So THATS what good teaching looks like.

This year I have been spending one day a week at an elementary school as part of my administrative credential program. At first I was a bit apprehensive; I am a high school teacher, I have no interest or knowledge in the k-8 world. I have found the experience to be very interesting. I am learning a lot about elementary schools, and I am learning a lot about younger students. It turns out that they are not so scary after all. 

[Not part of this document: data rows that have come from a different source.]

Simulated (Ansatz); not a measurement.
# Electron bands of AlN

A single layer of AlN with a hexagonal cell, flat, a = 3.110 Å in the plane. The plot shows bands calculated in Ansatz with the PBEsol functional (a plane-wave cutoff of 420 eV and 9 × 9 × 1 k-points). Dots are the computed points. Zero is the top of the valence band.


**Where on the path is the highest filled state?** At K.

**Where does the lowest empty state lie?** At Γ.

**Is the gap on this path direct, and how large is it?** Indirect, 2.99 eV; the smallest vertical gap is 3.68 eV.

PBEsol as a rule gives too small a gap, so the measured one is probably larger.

Last week a math teacher asked me if I would please come by her room and observe her lesson because she wanted to hear my feedback. So this week the Principal and I dropped by the room for an observation. I realized that in 18 years of teaching I had never sat in another teachers classroom to specifically look at teaching, so I didn’t really know what to expect. I was stunned. Not only had I never seen teaching like that, I had never even imagined this level of good teaching! I had a hard time taking notes because I was so fascinated with how she was managing the class. Strategy after strategy being employed without so much as a moments pause. It was like the whole hour was perfectly planned, scripted, and rehearsed. I had never seen such a thing. 

I left the school that day not feeling very good about myself. In comparing my teaching with what I had seen in the math classroom I could only come to one conclusion; I suck. I consider myself a very reflective teacher. I think about how every lesson goes, and how I can improve the lesson next time. I do a lot of professional development, almost all of it on my own dime. I go to conferences and workshops, I use Twitter and G+, and yes, I read blogs. So how is it I could go this long without ever seeing really really good teaching?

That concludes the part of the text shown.